April 10, 2017 - 13:39 By Korea Herald

South Korea’s imports of US goods have increased sharply this year in an apparent reflection of Seoul’s efforts to reduce the trade imbalance between the two countries ahead of the release of the US Treasury Department’s latest currency report this week.

(Yonhap)

According to data from the Ministry of Trade, Industry and Energy, the country’s imports from the US rose 18.8 percent from a year earlier to $12.09 billion during the first quarter of the year. As a result, Korea saw its trade surplus with the US drop 34.2 percent on-year to $4.36 billion over the cited period.

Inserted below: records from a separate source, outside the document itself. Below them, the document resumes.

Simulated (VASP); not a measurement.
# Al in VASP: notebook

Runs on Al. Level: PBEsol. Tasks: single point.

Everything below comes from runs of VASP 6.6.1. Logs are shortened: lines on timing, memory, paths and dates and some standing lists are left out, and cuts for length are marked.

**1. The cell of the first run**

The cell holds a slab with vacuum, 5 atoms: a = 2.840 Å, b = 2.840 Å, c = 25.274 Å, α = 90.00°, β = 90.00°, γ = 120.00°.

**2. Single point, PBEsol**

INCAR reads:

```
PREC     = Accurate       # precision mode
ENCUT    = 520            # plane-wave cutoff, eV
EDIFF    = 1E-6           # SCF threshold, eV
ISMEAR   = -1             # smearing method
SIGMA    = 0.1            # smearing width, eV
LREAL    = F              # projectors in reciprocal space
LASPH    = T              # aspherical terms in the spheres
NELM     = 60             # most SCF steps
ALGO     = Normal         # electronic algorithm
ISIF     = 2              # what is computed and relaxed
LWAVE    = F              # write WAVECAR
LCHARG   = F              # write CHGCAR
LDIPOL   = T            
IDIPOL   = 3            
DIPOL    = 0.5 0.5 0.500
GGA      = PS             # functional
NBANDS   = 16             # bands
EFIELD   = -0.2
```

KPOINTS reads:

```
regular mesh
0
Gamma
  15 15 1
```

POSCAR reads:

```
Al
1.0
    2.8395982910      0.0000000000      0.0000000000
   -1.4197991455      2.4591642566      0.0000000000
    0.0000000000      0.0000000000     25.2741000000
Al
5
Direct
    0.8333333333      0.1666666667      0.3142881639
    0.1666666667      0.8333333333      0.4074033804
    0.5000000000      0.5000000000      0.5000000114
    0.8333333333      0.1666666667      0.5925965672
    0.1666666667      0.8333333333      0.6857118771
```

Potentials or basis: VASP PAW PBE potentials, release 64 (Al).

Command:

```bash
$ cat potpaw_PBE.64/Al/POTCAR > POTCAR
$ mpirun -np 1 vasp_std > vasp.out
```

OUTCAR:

Particularly during the first two months of the year, the country increased imports from the US by 213.2 percent in liquefied petroleum gas, 171.7 percent in bituminous coal, 25.6 percent in auto parts and 16.9 percent in aircraft parts, while the shipment of Korean goods to the world’s largest economy barely climbed.


The sharp decrease in trade surplus is seen by experts here as resulting from Korea’s efforts to deliberately increase imports from the US in order to avoid being designated a currency manipulator.

During his visit to the US in January, Finance Minister Yoo Il-ho, who doubles as deputy prime minister for economic affairs, suggested Korea would look for various ways to reduce its trade surplus with the US, the second largest market for Korean exporters.

Korea was one of the six countries put on a monitoring list by the US Treasury last October.

The three criteria for labeling a country as a currency manipulator are annual trade surplus with the US exceeding $20 billion, current account surplus accounting for more than 3 percent of gross domestic product and a net buying of foreign currencies surpassing 2 percent of GDP.

Korea has met the first two. Its annual net purchase of the dollar and other major foreign currencies has never exceeded 2 percent of its GDP since 2011.

The value of its currency has fallen since late last year as foreign capital is flooding into Korean equity and bond markets partly due to expectations the country’s financial authorities will make no attempt to “fine-tune” the currency movement out of concerns about the possibility of being designated a manipulator.

Yoo and Bank of Korea Gov. Lee Ju-yeol have repeatedly said there is a slim chance of Korea being designated a manipulator when the US Treasury releases its biannual currency report around April 14. But the top financial and monetary policymakers have still cautioned the country should not let down its guard against such a possibility.

Shin Se-don, an economics professor at Sookmyung Women’s University in Seoul, criticized them for having made “unnecessary remarks,” which suggested Korea would raise no objection to the designation as a manipulator even though the measure went against the US-set rules.

The cautious and sensitive attitude policymakers here have shown toward the issue may be understood as reflecting their concerns about the impact of designation as a currency manipulator on the Korean economy.

Companies from a country labeled as a manipulator would be subjected to disadvantages in doing business in the US, including exclusion from federal procurement programs.

Korea is more worried that the steep appreciation of its currency following the measure would hamper its exports that have rebounded in recent months on the back of a revitalizing global economy.

Policymakers hope to shore up the country’s economy, which is expected to grow below 3 percent for three consecutive years in 2017, by bolstering outbound shipments amid a slump in domestic consumption.

Keeping or facilitating the downward trend in the trade surplus with the US is expected to help Korea completely do without the possibility of being designated a currency manipulator.

The country’s surplus with the US has hovered above $20 billion since 2013, benefiting from a bilateral free trade accord that took effect a year earlier.

The on-year increase in the surplus peaked at 35.3 percent in 2013 before falling to 21.7 percent in 2014, 3.2 percent in 2015 and a minus 9.9 percent last year.

Some observers say the US may not want to worsen the public sentiment here by designating South Korea as a currency manipulator when close cooperation with the new government to be installed in Seoul following the May 9 presidential election is needed to cope with nuclear and missile threats from North Korea.

Korea may also take some ease from the lessened possibility of China being labeled a currency manipulator after it agreed with the US to closely consult on how to cut the bilateral trade imbalance during last week’s summit between their leaders.

China accounted for nearly half of the total US trade deficit, compared with a mere 3.8 percent for Korea.

Experts with cautious views say President Donald Trump’s administration will continue to consider currency manipulator designation as an effective tool to put pressure on major trading partners to be more serious on reducing trade surplus and help increase manufacturing jobs in the US.

Ha Tae-hyung, a former head of the Hyundai Research Institute, said Korea may need to go so far as to erase its trade surplus with the US for a temporary period to fend off currency pressure.